Friends and fathers, sons and colleagues
My dad didn't finish high school. He had the usual eight grades of the one- room district school to which he walked a quarter of a mile with his books, lunch pail, and dog to absorb the knowledge imparted by a girl high school graduate who taught all eight grades. She did impart a great deal more than folks today suppose.
As my dad got bigger, he had more and more chores to do at home, for there was no mother, no brothers and sisters, and he and his father were doing their best to keep going. The September morning came when Dad would walk two miles to the village and begin high school.

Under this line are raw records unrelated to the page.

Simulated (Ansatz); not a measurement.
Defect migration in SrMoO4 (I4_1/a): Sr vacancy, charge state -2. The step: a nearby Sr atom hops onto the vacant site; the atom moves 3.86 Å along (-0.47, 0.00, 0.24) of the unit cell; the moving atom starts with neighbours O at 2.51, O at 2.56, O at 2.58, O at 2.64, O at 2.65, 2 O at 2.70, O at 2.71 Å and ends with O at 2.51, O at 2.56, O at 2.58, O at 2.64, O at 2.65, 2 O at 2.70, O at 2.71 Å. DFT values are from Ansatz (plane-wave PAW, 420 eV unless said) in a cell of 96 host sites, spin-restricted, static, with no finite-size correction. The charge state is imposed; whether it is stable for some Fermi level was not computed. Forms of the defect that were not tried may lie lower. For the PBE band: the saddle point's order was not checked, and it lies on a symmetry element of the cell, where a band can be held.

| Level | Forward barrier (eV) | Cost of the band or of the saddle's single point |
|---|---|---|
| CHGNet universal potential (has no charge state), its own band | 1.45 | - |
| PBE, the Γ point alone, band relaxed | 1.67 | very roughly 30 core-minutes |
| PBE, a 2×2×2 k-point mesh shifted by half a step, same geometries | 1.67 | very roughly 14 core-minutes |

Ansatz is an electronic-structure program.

He was up at daylight doing barn chores. He made breakfast, his lunch, tidied the pantry, made the beds, and with his dog set out through the woods for town and the schoolhouse. Halfway, he sent the dog back home.
That October he would turn 15, and when he did, he quit school and left home to seek his fortune in Boston. Maine boys did that in those days. But before he quit he had a couple of experiences that he remembered always and frequently mentioned to me.
The first had to do with Arnold Crosby, a senior when Dad first came as a freshman, who had a grand bass voice and could be heard all over the place when he stood to recite his Greek lesson. Dad neglected his own studies to listen to Arnold, and his desires were kindled to study Greek.
Dad left school that October, so he never studied Greek, but he always urged me to take it. When my turn came, the school no longer offered Greek, so Dad and I settled for Latin.
Arnold came to school by horse and buggy, and stabled the nag at the Stilkey place while he was in school. He had to run over during noon hour to feed and water his horse, and several times Dad went along to lend a hand. Dad's leaving school ended that friendship. But another high school experience gave him a friend for life.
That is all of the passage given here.